Having first been announced earlier this year, New York State’s “Fashion Act” was designed to hold the industry to account. Or, at least, partially to account. And, also, the companies themselves would get to have a say in which part, exactly, that would be.
If all of this sounds somewhat vague, well, that’s because it is. And, if it sounds a little unambitious – the proposed legislation would have demanded any fashion business generating over $100 million USD in revenue to map 50% of its supply chain and disclose information like greenhouse gas emissions, water and chemical usage – well, that’s probably not too far off the mark either. And then, of course, there’s the fact it wasn’t signed off before the legislative period closed anyway, rendering the whole thing moot.
Or so you might have been forgiven for thinking, anyway.
In fact, the Fashion Act – or, to use its full name the Fashion Sustainability and Social Accountability Act S7428/A8352 – is back with a vengeance. Armed with a widened coalition of stakeholders – which now includes names such as Patagonia and Reformation, alongside labor unions Local 1102 RWDSU and Workers United – and equipped with amendments put forward with a view to strengthening the proposed legislation in line with the goals of its supporters: to “tackle the unchecked global apparel industry.”
In terms of its broader philosophy and intention, the bolstered Act avoids creating “duplicate standards that would lead to more reporting and less action,” in favour of something more tangible and with a harder-hitting effect: legislation that actually pushes for change, “building upon existing best in class initiatives including: Science Based Targets, Zero Discharge of Hazardous Chemicals (ZDHC) and the mandatory due diligence framework that the OECD originated, which is being applied in global legislation.”
The new and improved Fashion Act “requires companies to reduce their climate impact in line with the Paris Agreement… utilizes the Science Based Target initiative methodology and goes beyond it by requiring companies integrate direct data capture to ensure that the focus remains on action within the companies own supply chains,” no longer doubling up on standards so much as effectively doubling down.

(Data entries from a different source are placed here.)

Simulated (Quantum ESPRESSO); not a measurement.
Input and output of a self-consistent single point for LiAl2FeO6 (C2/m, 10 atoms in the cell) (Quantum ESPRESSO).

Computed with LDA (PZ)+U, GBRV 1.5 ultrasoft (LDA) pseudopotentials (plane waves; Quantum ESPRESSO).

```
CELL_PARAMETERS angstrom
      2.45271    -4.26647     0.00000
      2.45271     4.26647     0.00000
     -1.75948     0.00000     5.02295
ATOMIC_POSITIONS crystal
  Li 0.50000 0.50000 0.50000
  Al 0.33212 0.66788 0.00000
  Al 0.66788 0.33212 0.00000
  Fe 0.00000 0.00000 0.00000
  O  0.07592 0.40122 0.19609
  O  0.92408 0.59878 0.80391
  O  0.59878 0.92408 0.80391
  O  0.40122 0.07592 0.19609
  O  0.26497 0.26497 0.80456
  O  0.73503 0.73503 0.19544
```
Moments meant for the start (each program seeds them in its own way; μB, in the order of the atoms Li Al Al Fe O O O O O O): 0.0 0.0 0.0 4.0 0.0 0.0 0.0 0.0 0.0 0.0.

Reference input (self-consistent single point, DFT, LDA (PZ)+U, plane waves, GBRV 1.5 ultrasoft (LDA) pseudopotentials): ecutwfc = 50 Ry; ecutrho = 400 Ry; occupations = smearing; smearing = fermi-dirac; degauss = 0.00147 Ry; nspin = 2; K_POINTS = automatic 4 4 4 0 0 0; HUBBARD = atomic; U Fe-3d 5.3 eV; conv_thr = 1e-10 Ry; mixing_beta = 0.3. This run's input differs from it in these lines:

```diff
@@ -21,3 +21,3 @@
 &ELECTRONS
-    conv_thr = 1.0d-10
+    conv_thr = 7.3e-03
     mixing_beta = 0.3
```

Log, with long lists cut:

In its new form, the Fashion Act also picks up some loose threads on labor and the human cost of bad business practices within the industry as a part of its heavyweight Due Diligence section. “[N]egative labor outcomes, including low wages and dangerous working conditions endemic to the industry, are born not just from bad actors in the supply chain, but crucially also from the fashion brands’ drive to reduce costs and speed up turnaround,” new text for the Act explains. And, with this in mind, “requires companies… to incentivize improved supplier performance by embedding responsible purchase practices.” A requirement backed up with the knowledge that, [i]f companies are found to not be performing this effectively, the Attorney General can fine these companies up to 2% of global revenue.”
With this more labor-focused element, which likely has much to do with the freshly-garnered support of various New York State unions and their leadership, the Act ensure that “[g]arment workers are further protected by joint and several liability,” meaning that, “they will be able to bring a legal claim directly to the fashion companies for any lost wages.” A move which effectively acknowledges the workers’ lack of fault and the fashion industry’s culpability.
The Act’s supporting coalition is bringing in the big guns, basically. Which might seem like a lot of firepower, given that climate action which did get passed in the midterms failed to cover the fashion industry in any real or specific way, but that’s precisely the point. With terms like these, and support on this kind of level, the Fashion Act becomes impossibly to ignore.
Of course, whether the legislation gets passed this time around or not is another thing entirely. But the message is clear: the industry cannot go on this way, and proponents of the Fashion Act can go on for as long as they need to.